J.D.R. Hawkins

One bullet can make a man a hero… or a casualty.

150th Anniversary of the Gettysburg Address

One of the greatest American speeches took place 150 years ago at a small town in Pennsylvania known as Gettysburg. The occasion was the dedication of the Soldiers National Cemetery, following the bloodiest three days in our history that took place during the Civil War. At the time, both sides believed themselves to be victorious, but by July 4, 1863, it became apparent that the Union had succeeded in defeating the Confederates when General Lee ordered his army to retreat back into Virginia.

The number of casualties was immense: Union losses numbered 23,055 (3,155 killed, 14,531 wounded, and 5,369 captured or missing). It is believed that Confederate casualties were similar, although the exact number is questionable. Four months after the battle, President Abraham Lincoln was invited to speak, along with Edward Everett, a popular orator of the time. It is rumored that the president wrote his speech on the train ride to Gettysburg, but this has been undocumented. Lincoln’s speech lasted just over two minutes, but it has lasted through the ages, and is as follows:

Four score and seven years ago our fathers brought forth on this continent, a new nation, conceived in Liberty, and dedicated to the proposition that all men are created equal.
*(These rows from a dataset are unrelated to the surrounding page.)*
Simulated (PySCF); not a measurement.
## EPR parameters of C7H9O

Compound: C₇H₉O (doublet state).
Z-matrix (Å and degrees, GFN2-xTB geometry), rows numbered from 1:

Now we are engaged in a great civil war, testing whether that nation, or any nation so conceived and so dedicated, can long endure. We are met on a great battle-field of that war. We have come to dedicate a portion of that field, as a final resting place for those who here gave their lives that that nation might live. It is altogether fitting and proper that we should do this.

But, in a larger sense, we can not dedicate — we can not consecrate — we can not hallow — this ground. The brave men, living and dead, who struggled here, have consecrated it, far above our poor power to add or detract. The world will little note, nor long remember what we say here, but it can never forget what they did here. It is for us the living, rather, to be dedicated here to the unfinished work which they who fought here have thus far so nobly advanced. It is rather for us to be here dedicated to the great task remaining before us — that from these honored dead we take increased devotion to that cause for which they gave the last full measure of devotion — that we here highly resolve that these dead shall not have died in vain — that this nation, under God, shall have a new birth of freedom — and that government of the people, by the people, for the people, shall not perish from the earth.